1.1 - What is RL for SC2
The documentation so far has focused on building scripted agents. In that paradigm, you, the developer, explicitly write the rules (if/then/else
logic) that determine the bot's behavior. Reinforcement Learning (RL) introduces a fundamentally different approach: instead of writing the rules, you define a goal, and the agent learns its own rules through trial and error.
This section will guide you through building a learned agent, where the "brain" of the bot is a neural network model trained using libraries like stable-baselines3
.
Two Paradigms- Scripted vs. Learned
Feature | Scripted Agent (Traditional Bot) | Learned Agent (RL Bot) |
---|---|---|
Developer's Role | Write explicit rules for every scenario. | Design the learning environment, observation, actions, and reward signal. |
Decision Making | Based on a pre-defined logic tree. | Based on a learned policy that maps observations to actions. |
Behavior | Predictable and consistent. | Can be creative and discover non-obvious strategies. |
Primary Challenge | Anticipating all possible game states. | Designing a reward function that leads to desired behavior; long training times. |
The Core RL Workflow
At its heart, RL is a feedback loop between an Agent and an Environment.
+------------------+ +------------------+
| |-----------| |
| Agent | Action | Environment |
| (Your RL Model) |---------->| (StarCraft II) |
| | | |
+-------^----------+ +--------v---------+
| |
| Observation + Reward |
+--------------------------------+
- The Agent observes the state of the Environment.

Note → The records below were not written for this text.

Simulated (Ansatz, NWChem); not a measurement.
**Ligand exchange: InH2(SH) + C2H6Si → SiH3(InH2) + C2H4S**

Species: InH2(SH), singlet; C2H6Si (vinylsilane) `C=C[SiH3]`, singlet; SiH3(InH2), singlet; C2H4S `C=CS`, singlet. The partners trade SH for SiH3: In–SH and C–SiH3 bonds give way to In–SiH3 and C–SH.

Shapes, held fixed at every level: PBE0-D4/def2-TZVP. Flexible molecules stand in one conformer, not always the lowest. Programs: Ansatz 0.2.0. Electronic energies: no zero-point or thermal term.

- Based on the observation, the Agent chooses an Action.
- The Environment updates based on the Action and returns a new Observation and a Reward signal.
- The Agent uses the Reward to update its internal strategy (its Policy) to take better actions in the future.
Key Terminology
Term | Definition in our SC2 Context |
---|---|
Agent | The stable-baselines3 model we will train. This is the "brain." |
Environment | The StarCraft II game, wrapped in a custom gymnasium interface. |
Observation | A numerical representation of the game state (e.g., an array with minerals, supply, unit health). |
Action | A discrete choice the Agent makes (e.g., 0 for "do nothing," 1 for "build worker"). |
Reward | A numerical score (+1 , -10 , etc.) we give the Agent to reinforce good behavior and punish bad behavior. |
Policy | The internal strategy of the Agent; essentially, a function that decides which action to take for a given observation. |
Our Goal for This Section
Our project is to build the bridge between python-sc2
and stable-baselines3
and train agents to complete specific tasks.
- Task 1: Create a reusable
gymnasium
environment for StarCraft II. - Task 2: Train an agent to perform a simple economic task.
- Task 3: Train an agent to make a simple macroeconomic trade-off.
- Task 4: Train an agent to perform a simple combat micro task.
Why is RL Challenging in StarCraft II?
Applying RL to a complex game like StarCraft II is difficult for two main reasons:
- Massive State Space: The number of possible game states is nearly infinite. We must carefully select a small subset of features for our agent to observe.
- Credit Assignment Problem: A game can last for minutes. If you win, was it because of a good decision you made 30 seconds ago or 10 minutes ago? Designing reward functions that correctly assign credit is a major challenge.
In the following chapters, we will address these challenges by starting with very simple, focused tasks.